An excellent teacher can alter the life path of a child.  Recent studies confirm what we have known anecdotally for years: teachers have a dramatic effect on the quality of a child’s education.  An excellent teacher can teach twice as much content as an ineffective teacher in a given academic year.  Effective teachers increase student achievement more than any other variable, including the amount of money spent per pupil and class size.  For students who are already behind, this means that an excellent teacher can be the difference between graduating high school and dropping out.  Effective teachers work tirelessly for their students to ensure their success.  We believe excellent teachers should be commended for their work and we support Governor Malloy’s proposed reforms of the teacher evaluation process that will reward these teachers.
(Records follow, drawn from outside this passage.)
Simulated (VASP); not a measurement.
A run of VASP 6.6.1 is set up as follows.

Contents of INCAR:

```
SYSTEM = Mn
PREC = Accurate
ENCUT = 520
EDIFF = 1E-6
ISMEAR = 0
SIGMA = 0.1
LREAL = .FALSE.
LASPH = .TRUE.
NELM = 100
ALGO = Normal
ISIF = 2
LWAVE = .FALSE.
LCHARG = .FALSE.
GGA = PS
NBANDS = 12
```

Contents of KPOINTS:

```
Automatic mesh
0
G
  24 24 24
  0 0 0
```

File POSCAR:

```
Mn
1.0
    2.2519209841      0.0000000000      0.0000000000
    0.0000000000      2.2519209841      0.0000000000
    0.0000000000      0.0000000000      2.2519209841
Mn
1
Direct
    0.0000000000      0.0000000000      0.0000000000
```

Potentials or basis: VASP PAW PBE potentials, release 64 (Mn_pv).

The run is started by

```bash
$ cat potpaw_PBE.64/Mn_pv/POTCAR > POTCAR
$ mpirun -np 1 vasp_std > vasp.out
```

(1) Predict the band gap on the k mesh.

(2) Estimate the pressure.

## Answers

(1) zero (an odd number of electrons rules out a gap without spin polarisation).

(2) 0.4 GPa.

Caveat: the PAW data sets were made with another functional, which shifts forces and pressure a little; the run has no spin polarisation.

Assessments used to measure student achievement must be rigorous, evidence based, and objective.  As educators, many of us have witnessed the unfortunate collateral damage of education reforms that measure student learning according to standardized tests.  Rather than increasing student achievement, legislation such as No Child Left Behind has encouraged administrators to adopt stopgap strategies that replace substantive learning with test prep.  Tests that are predominately multiple-choice, tests that measure factual recall rather than critical thinking, and tests that are culturally biased are not valid indicators of student learning.  Students’ performance on these tests should not be used to measure teacher effectiveness and should not be the basis for deciding whether or not teachers are awarded tenure.  We support the inclusion of provisions in SB 24 that encourage the use of data to measure student achievement and teacher effectiveness, given that the assessments used to collect this data are rigorous and reliable.

Poverty is a significant obstacle to student achievement but it is not determinative.  Teachers who work in schools in economically under-resourced areas face significant challenges.  Many opponents of the governor’s bill argue that the public education system cannot be fixed until poverty is fixed.  As teachers who have worked in under-resourced communities, we know that our students are often at a severe disadvantage compared to their peers in more affluent areas.  By the time students in low-income communities start school, they may already have fallen behind their peers due to lack of resources such as access to books and early education programs.  We support the proposed expansion of the provisions of SB 24 that provide funding to increase students’ access to early education programs and empower non-profit organizations support teachers in under-resourced communities who face additional challenges.